How to ruin Linus's vacation
Did you know...? LWN.net is a subscriber-supported publication; we rely on subscribers to keep the entire operation going. Please help out by buying a subscription and keeping LWN on the net. |
It's all Hugh's fault.
Linus was all set to release the final 3.0 kernel when Hugh Dickins showed up on the list with a little problem: occasionally a full copy of the kernel source tree fails because one of the files found therein vanishes temporarily. What followed was a determined bug-chasing exercise which demonstrates how subtle and tricky some of our core code has become. The problem has been found and squashed, but there may be more.
A bit of background might help in understanding what was happening here. The 2.6.38 release included the dcache scalability patches; this code uses a number of tricks to avoid taking locks during the process of looking up file names. For the right kind of workload, the "RCU walk" method yields impressive performance improvements. But that only works if all of the relevant directory entry ("dentry") structures are in the kernel's dentry cache and the lookup process does not race with other CPUs which may be making changes on the same path. Whenever such a situation is encountered, the lookup process will fall back to the older, slower algorithm which requires locking each dentry.
The dentry cache (dcache) is a highly dynamic data structure, with dentries coming and going at all times. So one CPU might be removing a dentry at the same time that another is using it to look up a name. Chaos is avoided through the use of read-copy-update (RCU) to manage the removal of dentries; a dentry may be removed from the cache, but, if the thread using that dentry for lookup got a reference to it before its removal, the structure itself will continue to exist for as long as that thread needs it. The same should be true of the inode structure associated with that dentry.
Hugh tracked the problem down to a bit of code in walk_component():
err = do_lookup(nd, name, path, &inode); /* ... */ if (!inode) { path_to_nameidata(path, nd); terminate_walk(nd); return -ENOENT; }
If do_lookup() returns a null inode pointer, walk_component() assumes that a "negative dentry" has been encountered. Negative dentries are kept in the dentry cache to record the fact that a specific name does not exist; they are an important performance-enhancing feature in the Linux virtual filesystem layer. To see an example, run any simple program under strace and watch how many system calls return with ENOENT; lookups on nonexistent files happen frequently. What Hugh determined was that this inode pointer was coming back null even though the file exists, leading the code to believe that a negative dentry had been found and causing the "briefly vanishing file" problem.

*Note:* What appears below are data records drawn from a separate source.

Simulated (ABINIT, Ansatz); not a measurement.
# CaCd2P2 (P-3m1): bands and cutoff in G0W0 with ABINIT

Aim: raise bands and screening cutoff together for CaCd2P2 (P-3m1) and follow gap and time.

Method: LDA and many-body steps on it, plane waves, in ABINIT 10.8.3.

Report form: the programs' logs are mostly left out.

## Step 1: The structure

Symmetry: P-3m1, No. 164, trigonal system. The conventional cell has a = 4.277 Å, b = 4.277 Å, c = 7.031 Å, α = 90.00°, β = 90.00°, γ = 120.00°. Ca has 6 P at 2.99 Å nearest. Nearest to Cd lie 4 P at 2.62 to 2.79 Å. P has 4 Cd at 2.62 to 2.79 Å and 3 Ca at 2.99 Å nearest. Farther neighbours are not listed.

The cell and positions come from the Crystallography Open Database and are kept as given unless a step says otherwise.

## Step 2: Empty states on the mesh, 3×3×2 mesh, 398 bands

Hugh must have looked at this code for some time before concluding that the kernel must be removing the dentry from the dcache at just the wrong time during the lookup process. As described above, the dentry itself continues to exist after its removal from the cache, but that does not mean that it is unchanged: the removal process sets its d_inode pointer to NULL. (It's worth noting that this behavior goes against normal RCU practice, which calls for the structure to be preserved unmodified until the last reference is known to be gone). Hugh concluded that this null pointer was being picked up later by the lookup process, causing walk_component() to conclude that the file does not exist when all that had happened was the removal of a dentry from the cache. His problem report included a patch causing the lookup code to check much more carefully when the inode pointer comes up null.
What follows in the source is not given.